Sunday, November 07, 2004

Ronald Reagan Did not Win the Cold War, at Least Not Single Handedly

Flush with victory, I noticed more editorials in today's newspaper about Reagan winning the cold war. With this in mind I submit the following:

While his most ardent supporters are clamoring to give President Reagan full credit for ending the cold war I would note, humbly, they do a disservice both to their cherished hero and millions of others who fought for decades to bring about an end to the threat of communist aggression.

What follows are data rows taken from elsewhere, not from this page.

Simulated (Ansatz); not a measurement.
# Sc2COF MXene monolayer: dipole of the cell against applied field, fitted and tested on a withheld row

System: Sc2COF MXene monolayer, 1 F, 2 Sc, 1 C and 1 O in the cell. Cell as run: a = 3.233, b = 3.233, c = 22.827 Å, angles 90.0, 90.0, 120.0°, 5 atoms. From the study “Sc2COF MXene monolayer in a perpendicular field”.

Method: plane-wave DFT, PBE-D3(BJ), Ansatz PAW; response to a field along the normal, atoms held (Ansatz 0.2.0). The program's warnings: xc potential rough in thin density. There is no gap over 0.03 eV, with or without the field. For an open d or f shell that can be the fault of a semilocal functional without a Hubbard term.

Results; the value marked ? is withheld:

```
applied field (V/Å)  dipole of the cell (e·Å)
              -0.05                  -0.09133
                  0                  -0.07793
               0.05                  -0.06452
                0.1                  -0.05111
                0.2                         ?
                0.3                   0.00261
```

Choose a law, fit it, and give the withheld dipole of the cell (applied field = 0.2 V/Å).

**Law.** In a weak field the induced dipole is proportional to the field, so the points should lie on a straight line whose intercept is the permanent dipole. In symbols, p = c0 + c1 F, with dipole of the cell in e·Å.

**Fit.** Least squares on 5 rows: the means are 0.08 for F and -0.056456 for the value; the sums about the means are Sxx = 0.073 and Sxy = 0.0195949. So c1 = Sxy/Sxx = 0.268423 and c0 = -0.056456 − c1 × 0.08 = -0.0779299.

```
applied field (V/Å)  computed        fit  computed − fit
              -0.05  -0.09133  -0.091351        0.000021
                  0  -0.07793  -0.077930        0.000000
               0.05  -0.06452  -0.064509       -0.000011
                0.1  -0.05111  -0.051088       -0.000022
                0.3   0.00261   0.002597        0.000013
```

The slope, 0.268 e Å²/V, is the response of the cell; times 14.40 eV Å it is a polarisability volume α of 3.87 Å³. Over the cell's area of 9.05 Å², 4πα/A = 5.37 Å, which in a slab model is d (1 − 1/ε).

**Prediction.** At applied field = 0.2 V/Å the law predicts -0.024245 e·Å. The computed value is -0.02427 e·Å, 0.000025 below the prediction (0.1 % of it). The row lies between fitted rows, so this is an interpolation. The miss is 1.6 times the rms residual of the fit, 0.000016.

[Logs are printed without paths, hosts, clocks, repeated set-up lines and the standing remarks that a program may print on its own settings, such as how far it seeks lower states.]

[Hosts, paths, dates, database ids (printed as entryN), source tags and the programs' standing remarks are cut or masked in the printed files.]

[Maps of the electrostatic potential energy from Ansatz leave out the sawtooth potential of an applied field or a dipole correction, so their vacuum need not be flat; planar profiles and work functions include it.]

In bestowing sole credit on Reagan for ending the cold war we do a disservice to President Truman who ordered the Berlin Airlift during his confrontation with the Soviets. We also ignore Truman’s and Eisenhower's stand against communism in Korea, as well as the sacrifice of hundreds of thousands of American service men and women who served in that conflict. Kennedy stood firmly against the Soviets over missiles in Cuba. Johnson's escalation of the war in Vietnam, a painful memory for many in our nation, was none-the-less a stand against communist aggression. Nixon had the foresight and courage to establish relations with China creating a powerful eastern front against the Soviets in the cold war. President Carter imposed stiff economic sanctions against the Soviets while undertaking one of the largest defense buildups in peace-time US history. We also forget the legacy of George Bush Sr. who presided over the Soviet Union's final demise.

President Reagan's supportesr also detract from the courage of the Hungarian people who rose up against the Soviets in 1956 and threatened to remove their nation from the Warsaw pact; an action undertaken at enormous risk and at terrible cost. Also forgotten is the courage of the Czechoslovakians whose attempt to create "socialism with a human face" was brutally crushed in August of 1968 ending "Prague Spring." What of the founding of the Solidarity trade union in Gdansk, Poland in 1980 and the uprising of the East German people who toppled the Berlin Wall in 1989, an event prompted in large measure by a visit just days earlier by Mikhail Gorbachev? These bold acts of defiance each took their toll on the Soviet Empire.

Finally, we must remember the legacy of Mikhail Gorbachev who introduced glasnost ("openness") and perestroika ("restructuring"). It was Gorbachev who renounced the Brezhnev Doctrine and allowed those nations trapped behind the iron curtain to turn to democracy. Indeed, could President Reagan's dramatic results in arms reduction have been achieved so quickly without his partnership with Mikhail Gorbachev?

If President Reagan's place in cold war history seems large it is because he was standing on the shoulders of so many others who fought and seriously weakened the Soviet menace. As we rightfully honor President Reagan let us not forget everyone who fought and won the cold war. President Reagan, a man of self-deprecating humor and humble spirit, would have asked no less.